Police were stationed at 50-metre intervals or so throughout the amended route as it made its way towards the cenotaph on Govan Road.

Stewards from the band regularly ushered followers off the streets, meaning police did not need to intervene.

Along with the 800 or so band members, hundreds more lined the streets, following along the route.

As the band reached the parades focal point on Govan Road they passed near to St Anthony’s RC Church, which just three weeks earlier had been the site of a loyalist protest to a republican march by the James Connolly Flute Band.

However, on this occasion, there were no burning bins or clashes with police, as bands stopped to pay their respects.

A representative from the Pride of Govan Flute Band read the Ode of Remembrance from Laurence Binyon’s For the Fallen, as a wreath was laid.
Police intelligence published on Thursday indicated that as many as 200 republicans could be present on Saturday.

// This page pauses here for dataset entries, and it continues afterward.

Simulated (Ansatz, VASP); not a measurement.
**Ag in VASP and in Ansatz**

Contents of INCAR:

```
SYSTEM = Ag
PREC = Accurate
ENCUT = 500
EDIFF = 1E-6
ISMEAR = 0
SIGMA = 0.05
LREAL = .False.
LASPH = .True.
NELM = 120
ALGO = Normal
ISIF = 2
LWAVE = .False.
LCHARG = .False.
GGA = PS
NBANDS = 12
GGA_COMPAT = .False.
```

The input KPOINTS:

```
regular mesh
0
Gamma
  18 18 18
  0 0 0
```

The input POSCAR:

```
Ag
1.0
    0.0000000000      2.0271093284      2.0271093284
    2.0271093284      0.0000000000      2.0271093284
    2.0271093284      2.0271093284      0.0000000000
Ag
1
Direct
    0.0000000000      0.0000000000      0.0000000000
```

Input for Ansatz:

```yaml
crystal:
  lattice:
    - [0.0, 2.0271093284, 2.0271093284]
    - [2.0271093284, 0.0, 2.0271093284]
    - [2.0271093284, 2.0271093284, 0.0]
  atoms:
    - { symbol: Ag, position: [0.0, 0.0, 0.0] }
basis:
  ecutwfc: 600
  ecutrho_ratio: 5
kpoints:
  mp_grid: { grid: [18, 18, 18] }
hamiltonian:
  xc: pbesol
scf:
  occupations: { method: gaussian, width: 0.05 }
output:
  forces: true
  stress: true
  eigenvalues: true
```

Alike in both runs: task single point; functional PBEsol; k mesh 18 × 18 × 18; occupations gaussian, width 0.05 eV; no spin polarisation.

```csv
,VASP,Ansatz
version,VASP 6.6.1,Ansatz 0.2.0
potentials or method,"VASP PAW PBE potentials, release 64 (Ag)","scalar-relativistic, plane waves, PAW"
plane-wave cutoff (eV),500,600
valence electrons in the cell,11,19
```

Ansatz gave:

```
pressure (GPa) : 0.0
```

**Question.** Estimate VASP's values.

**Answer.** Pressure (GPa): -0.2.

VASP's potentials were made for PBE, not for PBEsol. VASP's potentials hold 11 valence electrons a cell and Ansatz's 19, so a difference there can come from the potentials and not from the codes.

Contrary to this, no opposition to the march was visible, with no violent scenes along the route, meaning the dozens of dogs and cops in riot gear were not needed.

READ MORE: Hundreds strong Loyalist march sets off through Govan

Following the stop on Govan Road the band’s continued their march back towards Lorne Street, where the procession was to end. 

Compared to previous marches the atmosphere was relatively subdued, with very little singing from supporters on either side of the street.

This week’s march is one of four which were taking place across Glasgow on Saturday, with others in the city centre, Springburn and Drumchapel.

Following a ban on six loyalist and republican events last weekend, Glasgow City confirmed there would be no ban put in place this week.